I’m sorry to have to do this (no, I’m definitely not) but tomorrow you are going into the groomers, and you are having a Lion Cut.
This apartment is too hot
You shed too much
You are too hot
You pant a lot
You shed too much
Boyfriend has asthma
You shed too much.
Obviously there is a TINY, not even really a factor, element of amusement that MIGHT arise once you’ve had your haircut, but I can assure you that has nothing to do with this decision, and that the list of phone numbers for cat agents you saw on my desk was for a friend.
There’s no need to be scared! It will be wonderfully cooling and liberating for you. To give you an idea, you will look a bit like these guys, but way cuter. You might even become as famous as Boo, an average dog who got world famous after having a stupid haircut and becoming a super cute dog. If you do become famous, it should be noted that you will need to pay for your own haircuts moving forward, and hand over 15% of all earnings.

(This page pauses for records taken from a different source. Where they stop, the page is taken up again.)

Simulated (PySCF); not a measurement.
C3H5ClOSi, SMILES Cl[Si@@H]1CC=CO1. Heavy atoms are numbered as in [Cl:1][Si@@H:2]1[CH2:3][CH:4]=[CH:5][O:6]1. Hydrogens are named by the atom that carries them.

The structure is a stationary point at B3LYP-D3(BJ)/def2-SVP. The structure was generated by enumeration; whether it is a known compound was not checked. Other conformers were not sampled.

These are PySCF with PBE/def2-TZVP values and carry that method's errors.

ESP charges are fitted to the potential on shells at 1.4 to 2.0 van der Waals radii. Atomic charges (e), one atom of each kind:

I love you, little lion boy. Time to show everyone what cute really looks like.
Would you look at these baby photos of you? Sweet, sloppy hairballs they’re magnificent.
My boy, it’s hard to explain how much I am missing you. Partly because it’s a real big amount, and partly because you’re a cat and cannot understand human talk, or read, let alone check my Tumblr.
Over three months without my furry little sidekick? Fuck that. Never again. I am so happy, so at home, deep-in-my-heart-at-home when you are trotting around the house behind me, and laying over my laptop when I work, pressing the ‘]’ key for four paragraphs with your paws while I nip to the loo, and placing a little soft lion paw on my neck at night as we sleep, even though I shouldn’t probably let you do that, but what kind of crazed fool would kick you off the bed?
I know you’ve had a fun time at Grandma and Grandpa’s house, and you may not even want to come home, but you’ve got no choice in the matter, you gorgeous little fur sack, it’s time to be smothered in love.